The MI Procedure

Monotone and FCS Logistic Regression Methods

The logistic regression method is another imputation method available for classification variables. In the logistic regression method, a logistic regression model is fitted for a classification variable with a set of covariates constructed from the effects. For a binary classification variable, based on the fitted regression model, a new logistic regression model is simulated from the posterior predictive distribution of the parameters and is used to impute the missing values for each variable (Rubin, 1987, pp. 167–170).

For a binary variable $Y_{j}$ with responses 1 and 2, a logistic regression model is fitted using observations with observed values for the imputed variable $Y_{j}$ and its covariates $X_{1}$, $X_{2}$, …, $X_{k}$:

\[  \mr {logit} (p_{j}) = {\beta }_{0} + {\beta }_{1} \,  X_{1} + {\beta }_{2} \,  X_{2} + \ldots + {\beta }_{k} \,  X_{k}  \]

where $X_{1}, X_{2}, \ldots , X_{k}$ are covariates for $Y_{j}$,   $p_{j} = \mr {Pr}( R_{j}=1 | X_{1}, X_{2}, \ldots , X_{k} )$,   and   $\mr {logit} (p) = \mr {log} ( p / (1-p) ).$

The fitted model includes the regression parameter estimates $\hat{\bbeta } = (\hat{\beta }_{0}, \hat{\beta }_{1}, \ldots , \hat{\beta }_{k})$ and the associated covariance matrix $\mb {V}_{j}$.

The following steps are used to generate imputed values for a binary variable $Y_{j}$ with responses 1 and 2:

  1. New parameters $\bbeta _{*} = ({\beta }_{*0}, {\beta }_{*1}, \ldots , {\beta }_{*(k)})$ are drawn from the posterior predictive distribution of the parameters.

    \[  \bbeta _{*} = \hat{\bbeta } + \mb {V}_{hj}’ \mb {Z}  \]

    where $\mb {V}_{hj}$ is the upper triangular matrix in the Cholesky decomposition, $\mb {V}_{j} = \mb {V}_{hj}’ \mb {V}_{hj}$, and $\mb {Z}$ is a vector of $k+1$ independent random normal variates.

  2. For an observation with missing $Y_{j}$ and covariates $x_{1}, x_{2}, \ldots , x_{k}$, compute the expected probability that $Y_{j}= 1$:

    \[  p_{j} = \frac{\mr {exp}({\mu }_ j)}{1+\mr {exp}({\mu }_ j)}  \]
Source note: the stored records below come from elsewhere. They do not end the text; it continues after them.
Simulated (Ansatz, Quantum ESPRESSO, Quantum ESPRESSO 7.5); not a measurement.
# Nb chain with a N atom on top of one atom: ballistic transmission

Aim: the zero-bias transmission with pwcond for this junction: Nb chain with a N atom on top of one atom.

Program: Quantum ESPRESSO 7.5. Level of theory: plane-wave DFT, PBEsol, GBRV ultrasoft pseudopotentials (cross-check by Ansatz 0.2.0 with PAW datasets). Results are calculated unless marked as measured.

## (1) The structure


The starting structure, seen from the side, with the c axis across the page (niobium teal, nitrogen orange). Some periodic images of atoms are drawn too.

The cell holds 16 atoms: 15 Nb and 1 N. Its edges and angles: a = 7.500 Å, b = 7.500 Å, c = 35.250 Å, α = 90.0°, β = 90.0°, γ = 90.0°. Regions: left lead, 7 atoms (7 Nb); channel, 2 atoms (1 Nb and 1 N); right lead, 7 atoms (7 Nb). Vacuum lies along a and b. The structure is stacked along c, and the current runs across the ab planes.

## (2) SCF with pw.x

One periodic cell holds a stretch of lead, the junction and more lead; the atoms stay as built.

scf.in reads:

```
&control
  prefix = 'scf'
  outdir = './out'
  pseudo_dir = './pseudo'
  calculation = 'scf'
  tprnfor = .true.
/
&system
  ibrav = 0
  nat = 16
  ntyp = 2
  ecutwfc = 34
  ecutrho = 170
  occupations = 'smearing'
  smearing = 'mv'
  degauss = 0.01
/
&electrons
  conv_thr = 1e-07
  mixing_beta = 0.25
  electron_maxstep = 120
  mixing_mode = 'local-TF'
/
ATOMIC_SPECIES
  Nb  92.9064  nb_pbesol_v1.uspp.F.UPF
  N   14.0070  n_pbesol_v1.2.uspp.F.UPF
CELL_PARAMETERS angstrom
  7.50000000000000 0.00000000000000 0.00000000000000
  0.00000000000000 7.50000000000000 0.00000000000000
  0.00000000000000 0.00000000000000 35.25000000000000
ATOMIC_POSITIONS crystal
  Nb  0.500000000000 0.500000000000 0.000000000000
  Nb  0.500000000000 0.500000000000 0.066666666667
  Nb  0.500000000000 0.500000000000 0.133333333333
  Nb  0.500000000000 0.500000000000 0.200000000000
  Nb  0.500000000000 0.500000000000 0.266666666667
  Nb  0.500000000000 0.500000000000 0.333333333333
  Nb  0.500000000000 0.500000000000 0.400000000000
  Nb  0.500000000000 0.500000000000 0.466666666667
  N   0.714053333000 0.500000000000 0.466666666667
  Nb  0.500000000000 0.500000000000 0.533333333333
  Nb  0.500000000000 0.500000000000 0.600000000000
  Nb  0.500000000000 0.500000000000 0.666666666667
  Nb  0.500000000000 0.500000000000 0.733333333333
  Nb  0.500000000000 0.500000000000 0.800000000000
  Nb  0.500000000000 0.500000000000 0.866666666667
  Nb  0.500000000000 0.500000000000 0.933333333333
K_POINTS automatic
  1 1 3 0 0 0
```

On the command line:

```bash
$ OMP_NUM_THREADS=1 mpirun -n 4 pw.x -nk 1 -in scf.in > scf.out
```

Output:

    where ${\mu }_ j = {\beta }_{*0} + {\beta }_{*1} \,  x_{1} + {\beta }_{*2} \,  x_{2} + \ldots + {\beta }_{*(k)} \,  x_{k}$.

  3. Draw a random uniform variate, u, between 0 and 1. If the value of u is less than $p_{j}$, impute $Y_{j}= 1$; otherwise impute $Y_{j}= 2$.

The preceding logistic regression method can be extended to include the ordinal classification variables with more than two levels of responses. The options ORDER= and DESCENDING can be used to specify the sort order for the levels of the imputed variables.